What follows is our second extract from Dave’s work in progress, currently entitled From Solipsism to Socialism – Portrait of a Political Animal. It traces Dave’s personal, social and political development from the 1970s to the turn of the millennium, trying to discover what may lie behind the social and political ideas we choose to identify with. For Dave, there is a complexity of subjective factors underpinning our ideologies, and more often than not, they are in no way ‘political’…
The perfect antidote to an evening’s political entertainment at the Young Conservatives meeting was going home to my favourite television show of the moment, Auf Wiedersehen, Pet – the story of a group of unemployed building workers who’d ‘got on their bikes’ to find work abroad. Dad was a fan of the show because it reminded him of his time in Germany, and because there was some swearing in it. When he picked Stephen and myself up from the meeting he was usually excited from having just watched it, and I was paranoid that he may not have recorded it.
“How was the ‘twits’ tonight?” Dad called my Young Conservative friends “the twits”.
“Yes, good. Did you remember to tape Auf Wiedersehen?”
“Of course I did, it is all set up for you when you get in.”
“Was it good?”
“Yes it was, Oz insulted the ‘erics’ and said ‘Bollocks man’.”
“Why was he insulting the ‘erics’? They’re not in Germany, they’re in Spain in this series.”
“Oh yeah, that’s right, but he still said ‘Bollocks man’. I love the Geordie accent, don’t you? We’re gannin’ doon the toon like. Why do they always say like? We had some Geordies in the army you know, canny lads like.”
And all the way home with Dad continually muttering to himself, “We’re gannin’ like, we’re gannin’ yem – that means ‘we’re going home’.” “They call women Pet, so it translates to ‘Goodbye love or dear’. “I still remember some German.”
“Yes we know.”
Stephen’s nose flared sarcastically.
As soon as we got in, Dad loaded up the video, whilst Mum made me a sandwich. “Why don’t you watch it as well Mum?”
“Oh, I don’t understand their accents so I wouldn’t be able to follow it.”
“Oh, it’s easy,” interjected Dad, “if they say ‘gannin’ yem’ that means going home, and they’re fond of saying ‘bollocks man’, or ‘bollicks man’ a lot. Yes, that’s it ‘bollicks’ not ‘bollocks’. We ‘ad a lot of ‘em in the army y’knaa, y’knaa.”
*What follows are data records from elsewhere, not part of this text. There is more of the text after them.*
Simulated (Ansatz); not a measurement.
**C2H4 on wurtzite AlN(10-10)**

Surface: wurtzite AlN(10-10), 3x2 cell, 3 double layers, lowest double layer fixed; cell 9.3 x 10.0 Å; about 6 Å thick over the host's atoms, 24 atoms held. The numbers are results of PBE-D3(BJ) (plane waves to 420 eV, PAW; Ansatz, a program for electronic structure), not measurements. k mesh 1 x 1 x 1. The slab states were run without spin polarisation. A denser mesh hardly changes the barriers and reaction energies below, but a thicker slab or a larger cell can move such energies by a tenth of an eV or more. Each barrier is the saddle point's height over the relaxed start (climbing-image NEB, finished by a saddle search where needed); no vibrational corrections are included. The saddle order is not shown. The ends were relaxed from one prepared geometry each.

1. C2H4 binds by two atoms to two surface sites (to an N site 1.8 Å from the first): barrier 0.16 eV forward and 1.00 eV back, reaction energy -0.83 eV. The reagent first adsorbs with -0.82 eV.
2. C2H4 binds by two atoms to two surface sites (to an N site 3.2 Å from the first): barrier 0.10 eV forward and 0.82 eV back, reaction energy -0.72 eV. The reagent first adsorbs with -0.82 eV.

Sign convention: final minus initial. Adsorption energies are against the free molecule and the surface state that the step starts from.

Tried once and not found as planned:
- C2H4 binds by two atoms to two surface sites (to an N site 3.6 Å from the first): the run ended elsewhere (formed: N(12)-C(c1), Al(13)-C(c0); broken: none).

“Well I won’t enjoy it if I can’t understand them, and they spend all their time swearing. Anyway, I have the wiping up to do, bring your plate out when you’ve finished the sandwich.”
Oh I loved this show, from the opening credits right through to the theme song at the end. Three Geordies from Newcastle, Barry from Birmingham, Bomber from Bristol, Moxy from Liverpool, and Wayne from London, living together in a wooden hut on a building site in Dusseldorf, Germany. All victims of the recent economic changes, yet these men continued to eke out a human existence in straitened circumstances forming strong bonds of friendship and solidarity as they went along. None of them wanted to leave their homes and families, but had nonetheless followed Norman Tebbit’s advice, and not only ‘got on their bikes’, but caught the ferry too. As ‘boring’ Barry from Birmingham, the group’s ‘intellectual’, put it, “I think Thatcherism is a misguided policy. That’s why I joined the SDP.” But even Oz, a big rough Geordie who was more likely to use his fists than his brain, was still human enough to care for his friends when it was needed. He hated the Germans with a passion, and considered himself a supporter of Arthur Scargill. His constant anti-German jibes often got him into the kind of trouble that only one’s friends can get you out of. Most of the group wanted to get along with the ‘erics’, as they referred to the Germans, and make the best of a bad situation, even educate themselves in aspects of German culture. But Oz rejected all of this, preferring to spend most of his spare time drinking and being socially obnoxious. As fellow Geordie and group ‘leader’ Denis put it, with words to the effect of, “I‘ve seen men like you before Oz, working abroad for the first time, getting all patriotic for the country that couldn’t employ you in the first place.”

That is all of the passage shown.